01. Shadows of Vanity
02. My Exit in Red
03. Lay Down Your Arms
04. The Spiral
05. In the Absence of Fire
06. Between the Dead and the Deceived
07. For the Taking
09. A Silent Prayer for the Haunted
2007 Lifeforce Records
I'll just lay it all out on the table. I really don't enjoy writing reviews for albums like Hell Within's Shadows of Vanity. It's the writing about the extremes of music, the excellent and the deplorable, which make this job fun, not taking care of the big, fat, meaty part of the curve in the middle. And that's exactly where Massachusetts' Hell Within lands: right smack dab in the middle.
Shadows of Vanity offers up a mix of melodic death, thrash and hardcore, all beneath a candy coating of rock choruses and a super clean production job. In many respects, Hell Within is similar to the mainstream-tinged metal acts that Shadows Fall and the Haunted have evolved into, and strongly emanates that made-for-Headbanger's Ball attitude. It's not awesome. It's not terrible. It's just kind of there.
Shadows of Vanity's mediocrity is cemented in nearly every song, as they alternate between competent metallic riffing and a number of predictable choruses and other trendy elements. The opening title track provides a perfect example as the enjoyable, thrash-heavy intro runs directly into the disc's first appearance of vocalist Matthew McChesney (editor's note: the group has since added a new singer). McChesney displays a wide vocal range throughout Shadows of Vanity, showcasing everything from guttural growls to the occasional slightly blackened high pitch scream, but it is his gritty singing that just rubs me the wrong way. It's one part Avenged Sevenfold, one part nu-metal and zero parts good. I hate to dog a band for one element of their sound, but nearly every song on this disc displays some decent potential in the metal realm and then gets torn to shreds after an excess of catchy rock choruses is injected.
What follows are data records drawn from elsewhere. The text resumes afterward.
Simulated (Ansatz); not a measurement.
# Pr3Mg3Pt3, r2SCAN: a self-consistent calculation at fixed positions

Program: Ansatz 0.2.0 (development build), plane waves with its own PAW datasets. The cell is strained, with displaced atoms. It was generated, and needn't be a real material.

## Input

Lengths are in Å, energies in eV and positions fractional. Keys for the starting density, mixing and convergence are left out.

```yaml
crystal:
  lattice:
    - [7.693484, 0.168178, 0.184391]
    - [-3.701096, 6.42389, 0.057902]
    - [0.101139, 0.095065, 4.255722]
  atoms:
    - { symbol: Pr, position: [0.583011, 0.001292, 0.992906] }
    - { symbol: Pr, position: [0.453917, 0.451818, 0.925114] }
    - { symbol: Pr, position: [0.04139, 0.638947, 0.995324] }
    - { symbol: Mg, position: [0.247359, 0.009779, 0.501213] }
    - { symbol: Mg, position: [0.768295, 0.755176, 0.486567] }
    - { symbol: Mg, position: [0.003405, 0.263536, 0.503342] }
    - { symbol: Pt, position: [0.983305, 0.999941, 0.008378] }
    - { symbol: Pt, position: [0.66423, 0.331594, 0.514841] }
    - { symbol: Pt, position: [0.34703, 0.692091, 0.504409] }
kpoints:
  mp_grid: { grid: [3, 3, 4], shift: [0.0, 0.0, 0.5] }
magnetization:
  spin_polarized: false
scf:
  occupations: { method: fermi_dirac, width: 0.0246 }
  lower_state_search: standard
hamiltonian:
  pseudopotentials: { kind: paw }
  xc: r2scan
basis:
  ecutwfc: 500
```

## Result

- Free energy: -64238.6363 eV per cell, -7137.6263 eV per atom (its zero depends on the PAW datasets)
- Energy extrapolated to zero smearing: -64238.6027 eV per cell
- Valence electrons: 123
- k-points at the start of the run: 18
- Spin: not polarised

However, there is one ray of hope on Shadows of Vanity. The album's shortest track, "Between the Dead and the Deceived," somehow managed to secure a place where it could exist free of frustrating rock contaminants and its melodic death metal foundation accompanied by persistent double bass, high screams and a bit of thrash is by far the most enjoyable part of the record. Sure, it's still a little overproduced and even a tad unoriginal as far as the European metal sound goes, but in comparison to the rest of the tracks, its praise is well-deserved.
Bottom Line: Hell Within's Shadows of Vanity is a chunk of well-produced metalcore that can be enjoyable when they turn on the thrash and frustrating when they fall back on predictable rock elements and some less-than-stellar singing. This record is mediocre. The End.